This is part 4 of an 8-part series

Such a succession of dates is rare in politics, where promises often evaporate as soon as they are made. On 28 November 2017, in Ouagadougou (Burkina Faso), French President Emmanuel Macron said: “I cannot accept that a large part of the cultural heritage of several African countries is in France. There are historical explanations for this, but there is no valid, lasting and unconditional justification for it. African heritage cannot only be [held] in private collections and European museums. African heritage should be promoted in Paris, but also in Dakar, Lagos and Cotonou, and this will be one of my priorities. I want the conditions to be in place within five years for the temporary or permanent restitution of African heritage to Africa.”

Objects presumably ‘acquired under unfair conditions’

A few months later, in March 2018, the Élysée announced the creation of a “reflection and consultation” mission for the restitution of African cultural heritage and the submission of an official report. It was not a coincidence: the declaration was made during the Paris visit of Patrice Talon, the Beninese president who had been asking France – since 2016 – to return parts of its heritage that were looted during the colonial period.

The drafting of the report was entrusted to art historian Bénédicte Savoy and Senegalese intellectual Felwine Sarr. Less than a year after Macron’s Ouagadougou speech and a few days before the planned submission date – 23 November 2018 – the text’s 232 pages were leaked to the press. The authors, who based their report almost exclusively on statistics from public collections in sub-Saharan Africa, recommended the rapid return of objects taken by force or “presumed to have been acquired under unfair conditions”.

This concerned “works” seized “during military confrontations”, those acquired “by military or administrative personnel active on the continent during the colonial period (1885-1960) or by their descendants”, those taken “during scientific missions prior to 1960” or lent by African institutions to certain museums for exhibitions or restoration campaigns, but were never returned.

Pillaged works head home

The issue of the restitution of Benin’s cultural heritage would soon come to the fore: the 26 works looted by General Dodds in Benin in 1892 were exhibited for the final time at the Quai-Branly Jacques-Chirac Museum in October 2021 before heading back to their homeland. To accomplish this, France’s inalienable and imprescriptible laws were not modified in substance, but an exception was made for Benin and Senegal.

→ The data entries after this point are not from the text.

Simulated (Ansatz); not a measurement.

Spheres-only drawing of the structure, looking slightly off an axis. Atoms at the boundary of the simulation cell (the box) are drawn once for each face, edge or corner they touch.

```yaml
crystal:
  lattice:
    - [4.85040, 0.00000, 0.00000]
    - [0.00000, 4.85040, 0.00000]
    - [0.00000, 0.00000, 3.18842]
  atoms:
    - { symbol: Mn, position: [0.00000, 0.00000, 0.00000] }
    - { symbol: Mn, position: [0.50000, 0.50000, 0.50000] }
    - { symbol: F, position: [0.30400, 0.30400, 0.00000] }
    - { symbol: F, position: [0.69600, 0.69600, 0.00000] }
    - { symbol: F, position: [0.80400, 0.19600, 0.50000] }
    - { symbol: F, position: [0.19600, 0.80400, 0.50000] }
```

On 24 December 2020, an amendment relating to the restitution of cultural property from these two countries took effect, making it possible to return the 26 pieces pillaged from Abomey by plane. They are now on display until 22 May at the Marina Palace in the port city of Cotonou.

The doors of King Gélé’s palace, from ancient Dahomey, on display at the Quai Branly Museum in Paris. © Michel Euler/AP/SIPA

For the Quai Branly Jacques-Chirac Museum alone, the Savoy-Sarr report cited 46,000 works acquired between 1885-1960 that could (potentially) be repatriated. Therefore, 26 is not much, but it’s a first step, and the Musée du Quai-Branly knows what it’s doing. Its new president, Emmanuel Kasarhérou, has highlighted the vast research project focused on its collection’s origins, particularly African ones.

“One of the contributions of the report is to push museums to question the collections from the colonial periods,” Kasarhérou says. “This is a real question, which has encouraged research on provenance and will allow us to identify sets that were taken by violence or by force. These two criteria will allow us to isolate works that can then be discussed if the [concerned] countries wish”. Kasarhérou’s final statement also seems to sum up Macron’s point of view: If African countries come forward on this issue, the French government is ready to talk with them.

A long-buried debate

And he is not the only one. One of the French president’s greatest achievements was the reopening of a debate that had long been overshadowed, even outside of France. However, soon after the Sarr-Savoy report was submitted, the opponents of restitution became less and less audible and their arguments – particularly concerning the quality of African museums – less and less convincing.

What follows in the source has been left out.